Friday, May 27, 2011

How We Must Live

Romans 6:22 But now that you have been set free from sin and have become slaves of God, the fruit you get leads to sanctification and its end, eternal life.



22 νυνὶ δὲ ἐλευθερωθέντες ἀπὸ τῆς ἁμαρτίας δουλωθέντες δὲ τῷ θεῷ ἔχετε τὸν καρπὸν ὑμῶν εἰς ἁγιασμόν, τὸ δὲ τέλος ζωὴν αἰώνιον.

This is the chapter that begins with the rhetorical question as to whether we should go on sinning so that grace may abound. Paul responds with the emphatic  μὴ γένοιτο, which is translated "by no means" in the ESV. I think a stronger translation is something like, "may it never happen!" or "let it never be so!" though of course neither of those flow as nicely in English. 

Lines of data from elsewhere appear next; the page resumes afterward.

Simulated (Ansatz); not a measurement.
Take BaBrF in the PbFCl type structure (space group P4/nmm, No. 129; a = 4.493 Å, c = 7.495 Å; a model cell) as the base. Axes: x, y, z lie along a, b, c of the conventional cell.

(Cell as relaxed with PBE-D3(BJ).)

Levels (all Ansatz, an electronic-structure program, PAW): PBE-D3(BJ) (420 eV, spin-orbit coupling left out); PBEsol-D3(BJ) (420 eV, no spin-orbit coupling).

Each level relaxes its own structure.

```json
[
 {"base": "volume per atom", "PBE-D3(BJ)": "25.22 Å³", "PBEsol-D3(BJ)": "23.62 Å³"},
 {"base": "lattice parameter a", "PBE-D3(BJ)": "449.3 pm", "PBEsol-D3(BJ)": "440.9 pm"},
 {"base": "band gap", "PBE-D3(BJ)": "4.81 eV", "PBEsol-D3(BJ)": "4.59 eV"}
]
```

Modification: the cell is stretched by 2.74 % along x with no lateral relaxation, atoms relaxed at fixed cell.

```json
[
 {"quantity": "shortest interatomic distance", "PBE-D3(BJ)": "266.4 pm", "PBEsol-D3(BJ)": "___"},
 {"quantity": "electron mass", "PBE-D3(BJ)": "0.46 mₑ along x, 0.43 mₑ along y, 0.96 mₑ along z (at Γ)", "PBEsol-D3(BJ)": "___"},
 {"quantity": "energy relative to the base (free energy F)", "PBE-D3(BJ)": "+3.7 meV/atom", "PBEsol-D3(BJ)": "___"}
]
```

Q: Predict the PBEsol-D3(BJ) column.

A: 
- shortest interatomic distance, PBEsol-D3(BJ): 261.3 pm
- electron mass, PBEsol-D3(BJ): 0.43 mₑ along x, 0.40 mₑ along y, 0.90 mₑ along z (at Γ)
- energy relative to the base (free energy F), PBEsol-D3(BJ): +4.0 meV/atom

The point is that Paul uses this chapter to explain what it means to be a child of God. The key phrase here is νυνὶ δὲ ἐλευθερωθέντες ἀπὸ τῆς ἁμαρτίας δουλωθέντες δὲ τῷ θεῷ. The words ἐλευθερωθέντες and δουλωθέντες are both aorist passive participles. They get a verbal sense to them with the pronoun νυνὶ. What he is saying is just what the text says in the ESV. He is saying that two things happened when we were saved. First, we were set free from sin. Second, we became slaves of God.


The reason I want to emphasize this is because Americans in particular tend to minimize the idea of slavery in the New Testament. We might go on and on about what slavery meant in that culture as we try to explain Colossians 3:22 or Ephesians 6:5. No matter how we slice it, a slave was bound to his master. Therefore, he had to do his master's will.


If we are truly saved then we are slaves of God. Now of course slaves disobey from time to time. We will deal with that tomorrow. The point is that we need to be in the mindset of total devotion to the Lord. To think less is to minimize what happened on the cross.


Where are you? Are you a slave of God or of sin? It's going to be one or the other.